“I would only believe in a god who knew how to dance.”
Thus Spoke Zarathustra, Fr. Nietzsche
“I won’t be a rock star. I will be a legend.”
This text will begin with a video. Watch it, even if it’s only for one minute.
London, 1 July 2017. Before the Green Day take the stage, Bohemian Rhapsody is played through the speakers.
65.000 people break into a sing along to a hymn. I call it “hymn” not just because I worship this song but also because there is a genuine element of worship in this scene.
And I have no doubt that those who were there to experience this glorious spectacle felt this much more intensely than we do when we watch the video on YouTube.
There were even more people and, certainly, a lot more intensity at Queen’s concerts when Freddie was still alive.
But even so, this video is – semiologically – religious in nature. Placed among the crowd, one on the left, one on the right, the two loudspeaker sets look like gigantic crosses. Light peeks through the clouds, the sun is shining on the sacerdotal cymbals, and everything looks so much like a looming Second Coming.
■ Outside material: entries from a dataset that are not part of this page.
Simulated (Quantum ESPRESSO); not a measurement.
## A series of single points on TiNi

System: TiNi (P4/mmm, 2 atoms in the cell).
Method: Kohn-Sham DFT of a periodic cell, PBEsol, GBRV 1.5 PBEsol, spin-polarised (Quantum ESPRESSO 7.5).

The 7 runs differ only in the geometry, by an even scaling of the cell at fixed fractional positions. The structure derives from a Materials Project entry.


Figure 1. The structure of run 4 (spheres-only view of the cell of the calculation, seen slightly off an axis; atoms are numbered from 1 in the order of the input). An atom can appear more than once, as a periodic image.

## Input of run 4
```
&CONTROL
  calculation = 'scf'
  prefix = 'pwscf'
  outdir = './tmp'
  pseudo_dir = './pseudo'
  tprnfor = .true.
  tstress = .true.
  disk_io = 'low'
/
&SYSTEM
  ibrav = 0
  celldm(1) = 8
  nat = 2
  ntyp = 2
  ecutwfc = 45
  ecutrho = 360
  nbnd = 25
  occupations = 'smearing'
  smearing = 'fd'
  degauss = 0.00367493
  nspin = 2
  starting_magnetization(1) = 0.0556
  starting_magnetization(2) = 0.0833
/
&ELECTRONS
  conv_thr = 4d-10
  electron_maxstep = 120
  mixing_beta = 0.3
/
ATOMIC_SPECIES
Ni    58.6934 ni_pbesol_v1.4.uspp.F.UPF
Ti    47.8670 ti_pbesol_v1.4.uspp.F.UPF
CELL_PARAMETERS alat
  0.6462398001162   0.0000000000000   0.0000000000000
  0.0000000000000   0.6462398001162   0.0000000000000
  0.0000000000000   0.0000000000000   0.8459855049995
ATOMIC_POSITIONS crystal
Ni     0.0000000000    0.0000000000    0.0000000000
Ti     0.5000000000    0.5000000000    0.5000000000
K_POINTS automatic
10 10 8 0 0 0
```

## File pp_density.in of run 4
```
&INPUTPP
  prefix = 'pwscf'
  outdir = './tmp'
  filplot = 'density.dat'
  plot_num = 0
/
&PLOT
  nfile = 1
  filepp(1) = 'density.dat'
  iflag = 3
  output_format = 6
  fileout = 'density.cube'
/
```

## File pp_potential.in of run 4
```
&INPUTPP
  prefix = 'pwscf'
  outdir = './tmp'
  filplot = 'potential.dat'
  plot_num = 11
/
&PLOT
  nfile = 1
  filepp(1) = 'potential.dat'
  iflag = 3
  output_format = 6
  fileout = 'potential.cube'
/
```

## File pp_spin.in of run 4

And what’s more important: the empty stage.
The man called Freddie Mercury does not exist, neither the one born Farrokh Bulsara.
Farrokh died of music with Freddie rising from his ashes like a phoenix. Then Freddie died of AIDS, this time leaving nothing behind.
Did he leave nothing behind? That is the question.
Much like believers do in Mecca, Jerusalem and the Vatican, the crowd in this concert worships an absent god. This is what the empty stage stands for.
The Queen is dead, long live the Queen.
Queens and prime ministers die, Stalins and Kennedys die, Gandhis and Guevaras die, Mercurys and Monroes die. Even gods die. What is left behind? The believers.
Freddie Mercury once said he would not be a rock star. He would be a legend. He achieved something even bigger than that: he became a god!
Think just how difficult that must have been for someone like him. He was a second-class citizen (in India when the country was part of the British Empire), he was born at the wrong place (how many of us know where Zanzibar is?), in a relatively poor family (his father was a civil servant), with the wrong religion (Zoroastrianism is older than Christianity but it’s not Christianity after all), with 4 extra teeth on the upper jaw and a homosexual orientation (when homosexuality was still a criminal offense).
What were the chances of Farrokh Bulsara becoming an idol?
It is difficult, perhaps even impossible, to understand the workings of our chaotic world. What made Bulsara become Mercury?
Was it his magnificent voice? The fortuity of meeting the rest of Queen? Was it his formidable skill in songwriting (he wrote more than half of Queen’s songs)?
Was it his stage presence? (His moves, his posture, the way he clenched his fists resembled that of a great orator, actor, prophet or Zarathustra – the founder of Zoroastrianism.)
Could it be the fact that when we see him, when we listen to him, we get a feeling of moral uplift? His music, his voice, his presence exalt us.
(A group of scientists recently tried to determine the most stimulating song, the song that makes listeners feel better, more blissful, happier than any other song. Guess which one it is: Don’t Stop Me Now by Queen, music and lyrics by Freddie.)
Was it his homosexuality? (He never tried to hide it but when he was asked about it in the rare interviews that he gave, he simply replied: “I am who I am”.)
Was it his love for cats? Or maybe his origin, his religion, his 4 extra teeth?
Was it the fact that he died young, as young as 45, before he had the time to age, write boring songs, try to dance on stage when he was as old as Queen Elizabeth?
What turns a person into an object of worship?
I think it’s impossible to grasp. It is the combination of external (social) and internal (personal) chaos.
Like another Zarathustra, Freddie played with chaos, danced with his demons, mocked the status quo, constructed his identity the way he wanted it to be.
What made him a god was this uniqueness of coincidences that is called Freddie Mercury, something that cannot be repeated.
I’m trying to finish this text, sitting on the balcony past midnight. A truly huge night-butterfly (like a little bat) falls on me, spins around the screen and sits on the keyboard. It is said that the dead return as night-butterflies.
OK, Freddie. I’ll stop here. I’ll leave you alone with your cats. (Are there any cats in Zoroastrian heaven?)